Sunday, July 15, 2012

New Work, Old Subject

I took a day to go to the mountains yesterday. My day did not go as planned but I've learned over the years not to plan too firmly and to roll with whatever happens. Besides, any day in the mountains is a good day for me. From our new house I usually would take a different route than I used to (shorter from here) but I was going to town anyway and from there it was about the same either way so I decided to revisit old haunts. Above is Mountain Pond on Rt. 30, a place I used to stop almost every time I went to the Adirondacks. The light was very nice on this group of shoreline rocks so here it is.

The woods are very dry. The DEC has issued a "high fire danger" warning. I noted that water levels on several ponds/lakes were down as much as a foot. Quite a change from my lean-to adoption trip when the water levels were a little high.

I decided to revisit Cascade Mt. Falls. A friend and I went there last year to make a series of photos one of which I posted on the blog and others that I put on Flickr. After that visit torrential rains from hurricane Irene flooded a lot of areas in the Adirondacks and caused landslides along some mountainside brooks including the one by Cascade Lakes. I wanted to see how the falls had changed. Answer: Dramatically!
There was a large slide on the mountainside above the falls where the brook used to run among trees. All the debris coming down the mountainside stripped the trees and vegetation that had bordered the falls leaving this wide bare swath of rock.
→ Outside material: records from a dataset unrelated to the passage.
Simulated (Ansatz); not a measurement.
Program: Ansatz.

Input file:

The damage was even more dramatic below. There used to be a shallow pool a the base of the falls which was made by an old dam that once captured the water for a hotel that was on the bit of land between Cascade Lakes. The slide took out the remains of the dam and carved a deep ravine where a shallow brook once ran through the woods below the falls. The amount and size of rocks that the slide moved is mind boggling. It will be a long time before this spot is as "scenic" as it once was.

Both photos were made with a Canon 7D and an 18-135mm lens. The falls are a three (horizontal) frame stitch. I discovered I didn't have my wide angle lens when I set up to make that photo so I had to improvise..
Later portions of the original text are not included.